The Economic Community of West African States (ECOWAS) Protocol on Free Movement of Persons states that citizens from all members states moving to other countries could not be referred as foreigners.
Instead of being referred to as foreigners, the revised Protocol described all migrants from any of the 16-member states as Community Citizens with the aim making citizens feel belonged in any member country they migrate into.
Dr Tony Luka Elumelu, the Principal Programme Officer of the Boarder Management and Migration of the ECOWAS Directorate of Free Movement brought this to the attention of Officers of the Ghana Immigration Service (GIS) saying, “migrants of ECOWAS extractions are not foreigners but community citizens”.
He was speaking at an interactive session with the GIS as part of an advocacy and sensitisation campaign on free movement and migration by ECOWAS and the International Organisation on Migration (IOM).
He urged the security operatives to be abreast with the new Protocol of the ECOWAS Commission and also be friendlier in their operations especially in the communities they operate to serve as a motivation for citizen to help execute their mandate.
Dr Elumelu said it was significant for all security operatives to know that ECOWAS Identity cards were now allowed as travelling document in the Community as adopted by the Commission.
He commended government of Ghana for being the third country out of four countries in the Community to deploy the ECOWAS Identity cards, adding that, so far Senegal, Guinea Bissau, Ghana and Benin were the countries that had deployed the ID cards.
On his part, Mr Laud Afriffa, the Deputy Comptroller General of Command and Operations at the GIS in his presentation commended the ECOWAS Commission and the IOM for pursuing the advocacy and campaign to help key stakeholders to understand the Protocol on Free Movement of persons and goods.
He said it was significant for the stakeholders to understand what was contained in the Protocol and use it in their day-to-day operations, ensuring its full and effective implementation to ease the economic operations within the community.
Mr Afriffa said all the advocacy was based on was the effective management of the boarders especially by the security operatives and how they managed people crossing from one member state to the other without being impediments but serving as checks.

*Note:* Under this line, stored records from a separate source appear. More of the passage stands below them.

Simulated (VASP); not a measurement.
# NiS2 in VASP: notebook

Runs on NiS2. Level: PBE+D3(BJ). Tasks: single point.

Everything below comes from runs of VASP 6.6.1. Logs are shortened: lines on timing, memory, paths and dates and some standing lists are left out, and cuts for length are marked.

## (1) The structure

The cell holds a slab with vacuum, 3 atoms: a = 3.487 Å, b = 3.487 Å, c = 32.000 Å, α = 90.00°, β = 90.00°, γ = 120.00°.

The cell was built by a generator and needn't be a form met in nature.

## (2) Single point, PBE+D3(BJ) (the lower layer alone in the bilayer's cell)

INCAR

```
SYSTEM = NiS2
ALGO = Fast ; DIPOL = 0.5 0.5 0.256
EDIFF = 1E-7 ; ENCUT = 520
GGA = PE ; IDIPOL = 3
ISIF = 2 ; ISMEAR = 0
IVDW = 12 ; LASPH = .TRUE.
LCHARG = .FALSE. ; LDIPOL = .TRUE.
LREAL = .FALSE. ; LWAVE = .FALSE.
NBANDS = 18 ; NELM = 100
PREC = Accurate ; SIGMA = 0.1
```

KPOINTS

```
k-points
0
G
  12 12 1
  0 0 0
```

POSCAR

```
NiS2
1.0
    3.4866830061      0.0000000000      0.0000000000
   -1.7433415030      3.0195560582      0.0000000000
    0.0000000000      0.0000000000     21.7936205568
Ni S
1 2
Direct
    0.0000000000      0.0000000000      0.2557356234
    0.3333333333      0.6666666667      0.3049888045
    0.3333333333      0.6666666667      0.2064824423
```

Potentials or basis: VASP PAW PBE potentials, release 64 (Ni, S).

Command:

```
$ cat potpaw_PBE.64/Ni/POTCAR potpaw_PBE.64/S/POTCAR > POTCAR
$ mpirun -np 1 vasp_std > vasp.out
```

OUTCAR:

He said boarder management in today’s world had changed as new ways had been adopted with the introduction of Security Governance Initiative by the Government.
This he said was important for the Security Agencies to work together to effectively manage the boarders.
He said it was a major responsibility for the security agencies to strike the balance between ensuring security and ensuring that those who have to move with goods could move without hindrances but move speedily.
The Deputy Comptroller General urged Community Citizens to recognise that free movement did not mean no responsibility saying that free is regulated and therefore those travelling across the boarders must ensure they travel with the appropriate travelling documents as stated in the ECOWAS protocol.
He urged all community citizens to abide by the rules governing every member country they found themselves to ensure that peace and security were not compromised.